Happens when training on batched data with warm_start = True and the data is unbalanced.
Error:
/Users/x/anaconda3/lib/python3.7/site-packages/numpy/core/_asarray.py:136: VisibleDeprecationWarning: **Creating an ndarray from ragged nested sequences (which is a list-or-tuple of lists-or-tuples-or ndarrays with different lengths or shapes)** is deprecated. If you meant to do this, you must specify 'dtype=object' when creating the ndarray
return array(a, dtype, copy=False, order=order, subok=True)
Traceback (most recent call last):
ml-pipeline/src/treeint_simple_example.py", line 22, in <module>
test_predict_prob, bias, contributions = ti.predict(rf, test_data.head(2))
File "/Users/x/anaconda3/lib/python3.7/site-packages/treeinterpreter/treeinterpreter.py", line 212, in predict
return _predict_forest(model, X, joint_contribution=joint_contribution)
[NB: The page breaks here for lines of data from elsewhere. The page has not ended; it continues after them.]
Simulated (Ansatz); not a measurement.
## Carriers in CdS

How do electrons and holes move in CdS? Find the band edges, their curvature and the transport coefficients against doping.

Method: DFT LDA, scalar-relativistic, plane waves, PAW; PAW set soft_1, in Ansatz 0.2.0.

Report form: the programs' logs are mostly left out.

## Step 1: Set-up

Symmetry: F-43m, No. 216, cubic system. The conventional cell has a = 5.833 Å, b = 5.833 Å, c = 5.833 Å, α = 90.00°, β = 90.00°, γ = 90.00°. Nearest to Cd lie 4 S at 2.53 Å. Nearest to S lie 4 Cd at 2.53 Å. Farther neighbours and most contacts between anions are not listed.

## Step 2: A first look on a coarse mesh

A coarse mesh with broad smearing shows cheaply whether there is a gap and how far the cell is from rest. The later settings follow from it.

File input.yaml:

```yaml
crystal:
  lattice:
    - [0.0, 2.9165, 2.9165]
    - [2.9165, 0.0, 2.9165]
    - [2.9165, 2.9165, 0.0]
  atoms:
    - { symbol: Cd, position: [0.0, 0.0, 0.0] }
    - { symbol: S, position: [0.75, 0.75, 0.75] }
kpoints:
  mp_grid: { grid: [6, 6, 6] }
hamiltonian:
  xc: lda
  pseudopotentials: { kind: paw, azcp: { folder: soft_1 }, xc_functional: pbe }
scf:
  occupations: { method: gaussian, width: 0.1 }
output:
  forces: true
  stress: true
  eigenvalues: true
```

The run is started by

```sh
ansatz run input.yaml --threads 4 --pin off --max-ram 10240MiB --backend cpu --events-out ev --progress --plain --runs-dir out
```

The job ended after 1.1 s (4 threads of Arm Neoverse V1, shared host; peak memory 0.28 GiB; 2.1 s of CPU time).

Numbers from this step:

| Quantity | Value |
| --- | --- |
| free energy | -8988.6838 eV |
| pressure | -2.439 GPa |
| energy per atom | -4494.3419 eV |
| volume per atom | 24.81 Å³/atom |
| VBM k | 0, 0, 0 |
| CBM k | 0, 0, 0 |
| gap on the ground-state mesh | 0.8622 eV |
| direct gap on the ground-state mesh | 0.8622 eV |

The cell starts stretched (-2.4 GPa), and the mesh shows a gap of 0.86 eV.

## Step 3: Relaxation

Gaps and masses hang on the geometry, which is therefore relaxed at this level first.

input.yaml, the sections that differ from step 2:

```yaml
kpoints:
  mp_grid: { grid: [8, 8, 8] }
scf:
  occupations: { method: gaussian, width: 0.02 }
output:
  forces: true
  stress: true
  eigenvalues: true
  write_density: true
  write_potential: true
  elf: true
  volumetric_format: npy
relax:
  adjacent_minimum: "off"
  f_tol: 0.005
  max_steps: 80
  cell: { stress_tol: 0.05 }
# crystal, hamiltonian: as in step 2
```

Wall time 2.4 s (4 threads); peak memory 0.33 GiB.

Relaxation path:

File "/Users/x/anaconda3/lib/python3.7/site-packages/treeinterpreter/treeinterpreter.py", line 166, in _predict_forest
return (np.mean(predictions, axis=0), np.mean(biases, axis=0),
File "<__array_function__ internals>", line 6, in mean
File "/Users/x/anaconda3/lib/python3.7/site-packages/numpy/core/fromnumeric.py", line 3373, in mean
out=out, **kwargs)
File "/Users/x/anaconda3/lib/python3.7/site-packages/numpy/core/_methods.py", line 144, in _mean
arr = asanyarray(a)
File "/Users/x/anaconda3/lib/python3.7/site-packages/numpy/core/_asarray.py", line 136, in asanyarray
return array(a, dtype, copy=False, order=order, subok=True)
**ValueError: could not broadcast input array from shape (2,1) into shape (2)**
Reproduction:
from sklearn.ensemble import RandomForestClassifier
from treeinterpreter import treeinterpreter as ti
import pandas as pd
# Random forest that can train on chunks of data.
rf = RandomForestClassifier(warm_start=True, n_estimators=1)
# data of chunk1
chunk1_data_vec = [0, 0]
chunk1_df = pd.DataFrame(data={'label': chunk1_data_vec, 'features1': chunk1_data_vec, 'features2': chunk1_data_vec})
# data of chunk2
chunk2_data_vec = [0, 0, 1, 1, 0, 0, 1, 1]
chunk2_df = pd.DataFrame(data={'label': chunk2_data_vec, 'features1': chunk2_data_vec, 'features2': chunk2_data_vec})
# fit first chunk of data that has a single label
rf.fit(X=chunk1_df.drop(['label'], axis='columns'), y=chunk1_df['label'])
# fit second chunk of data that has 2 labels
rf.n_estimators += 1
rf.fit(X=chunk2_df.drop(['label'], axis='columns'), y=chunk2_df['label'])
# test
test_data = chunk2_df.drop(['label'], axis='columns')
# regular predict
rf.predict_proba(test_data)
# tree interpreter predict
test_predict_prob, bias, contributions = ti.predict(rf, test_data.head(2))